Re: Optimising csum_fold()
From: Willy Tarreau
Date: Tue Nov 22 2022 - 11:25:42 EST
On Tue, Nov 22, 2022 at 01:08:23PM +0000, David Laight wrote:
> There are currently 20 copies of csum_fold(), some in C some in assembler.
> The default C version (in asm-generic/checksum.h) is pretty horrid.
> Some of the asm versions (including x86 and x86-64) aren't much better.
>
> There are 3 pretty good C versions:
> 1: (~sum - rol32(sum, 16)) >> 16
> 2: ~(sum + rol32(sum, 16)) >> 16
> 3: (u16)~((sum + rol32(sum, 16)) >> 16)
> All three are (usually) 4 arithmetic instructions.
>
> The first two have the advantage that the high bits are zero.
> Relevant when the value is being checked rather than set.
>
> The first one can generate better instruction scheduling (the rotate
> and invert can be executed in the same clock).
>
> The 3rd one saves an instruction on arm, but may need masking.

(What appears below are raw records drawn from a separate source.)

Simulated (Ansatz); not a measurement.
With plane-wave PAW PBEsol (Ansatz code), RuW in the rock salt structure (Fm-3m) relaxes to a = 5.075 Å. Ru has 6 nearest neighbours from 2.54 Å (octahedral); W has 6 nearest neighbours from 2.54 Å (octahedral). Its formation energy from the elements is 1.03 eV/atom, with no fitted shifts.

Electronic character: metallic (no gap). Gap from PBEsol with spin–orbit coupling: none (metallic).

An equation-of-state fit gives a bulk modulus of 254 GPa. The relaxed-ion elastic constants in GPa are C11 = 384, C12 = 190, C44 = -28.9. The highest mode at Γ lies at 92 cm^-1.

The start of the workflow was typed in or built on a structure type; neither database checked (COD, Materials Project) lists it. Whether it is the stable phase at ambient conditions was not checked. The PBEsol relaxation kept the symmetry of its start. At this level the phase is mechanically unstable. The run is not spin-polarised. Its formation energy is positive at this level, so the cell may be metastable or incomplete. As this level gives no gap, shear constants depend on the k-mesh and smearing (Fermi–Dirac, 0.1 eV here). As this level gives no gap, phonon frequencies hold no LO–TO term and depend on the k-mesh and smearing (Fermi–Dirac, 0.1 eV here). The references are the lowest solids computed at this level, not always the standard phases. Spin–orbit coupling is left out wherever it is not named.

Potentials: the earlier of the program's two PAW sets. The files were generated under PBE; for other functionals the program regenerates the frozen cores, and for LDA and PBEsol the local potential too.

> (I've not compiled an arm kernel to see how often that happens.)
>
> The only architectures where (I think) the current asm code is better
> than the C above are sparc and sparc64.
> Sparc doesn't have a rotate instruction, but does have a carry flag.
> This makes the current asm version one instruction shorter.
>
> For architectures like mips and risc-v which have neither rotate
> instructions nor carry flags the C is as good as the current asm.
> The rotate is 3 instructions - the same as the extra cmp+add.
>
> Changing everything to use [1] would improve quite a few architectures
> while only adding 1 clock to some paths in arm/arm64 and sparc.
>
> Unfortunately it is all currently a mess.
> Most architectures don't include asm-generic/checksum.h at all.
>
> Thoughts?
Then why not just have one version per arch, the most efficient one,
and use it everywhere ? The simple fact that we're discussing the
tradeoffs means that if we don't want to compromise performance here
(which I assume to be the case), then it needs to be per-arch and
that's all. At least that's the way I understand it.
Regards,
Willy